Canada’s Prime Minister Justin Trudeau has ordered major Canadian grocery companies to come up with a plan to “stabilize” prices of food. He has ordered them to come to Ottawa to meet with him, and given them until November to come up with a plan for lowering prices, or he will institute even higher taxes.
Trudeau told the heads of the five largest supermarket chains, including American stores Walmart and Costco, that they are to blame for high food prices.
“If their plan doesn’t provide real relief for the middle class and people working hard to join it, then we will take further action, and we are not ruling anything out including tax measures,” Trudeau said during meeting in London, Ontario, on Thursday.
“Large grocery chains are making record profits,” he said. “Those profits should not be made on the backs of people who are struggling to feed their families.”
The retailers have pushed back. While grocery prices have risen 8.5% in one year, retailers say the reason is higher costs from producers, suppliers, and transportation, as well as the war in Ukraine. Grocery stores typically work with extremely small profit margins of between 1 and 3%. They can stay in business only due to volume of sales.
“Rather than casting blame where the experts agree it does not belong, the federal government should look in the mirror,” the Retail Council of Canada said in a statement.“The government could take a number of steps to make food more affordable, including temporarily removing the carbon tax from farmers, food processors and distributors and cancelling government’s planned plastic packaging targets that could increase costs to grocers by $6bn a year.”
In addition to the plastic regulation, in 2021 Trudeau instituted a “carbon tax,” which he said would be capped at $50 a ton, but instead has tripled, driving prices up in Canada. He promised that 90% of the revenue from the carbon tax would be rebated to Canadians, but instead just 76% has been rebated.

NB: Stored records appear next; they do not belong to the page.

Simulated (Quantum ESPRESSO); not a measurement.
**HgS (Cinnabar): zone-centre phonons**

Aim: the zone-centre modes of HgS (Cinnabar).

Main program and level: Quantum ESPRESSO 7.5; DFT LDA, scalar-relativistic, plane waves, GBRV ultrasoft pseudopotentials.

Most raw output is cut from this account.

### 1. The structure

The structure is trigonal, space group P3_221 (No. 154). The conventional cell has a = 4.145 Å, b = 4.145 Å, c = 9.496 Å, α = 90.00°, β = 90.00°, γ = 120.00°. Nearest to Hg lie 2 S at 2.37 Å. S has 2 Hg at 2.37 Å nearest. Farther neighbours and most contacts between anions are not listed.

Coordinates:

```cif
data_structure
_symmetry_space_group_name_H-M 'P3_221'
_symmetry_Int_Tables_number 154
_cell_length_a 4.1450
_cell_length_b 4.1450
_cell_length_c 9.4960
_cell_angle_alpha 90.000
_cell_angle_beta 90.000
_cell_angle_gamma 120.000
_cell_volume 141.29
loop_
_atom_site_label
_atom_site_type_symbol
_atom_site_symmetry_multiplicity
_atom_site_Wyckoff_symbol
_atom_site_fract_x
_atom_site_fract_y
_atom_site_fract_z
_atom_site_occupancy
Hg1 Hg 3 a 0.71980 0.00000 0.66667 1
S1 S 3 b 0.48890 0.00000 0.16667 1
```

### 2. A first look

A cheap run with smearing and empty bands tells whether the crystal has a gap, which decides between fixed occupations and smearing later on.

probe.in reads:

Five main Canadian taxes increased in 2023 by hundreds of dollars per year for workers, employers, and consumers. According to the Fraser Institute think tank, Canada’s federal per-person program spending has reached unprecedented levels in recent years, “which puts a heavy burden on Canadian taxpayers who are ultimately responsible for footing the bill either through taxes today, or taxes tomorrow if the government allows debt to accumulate.”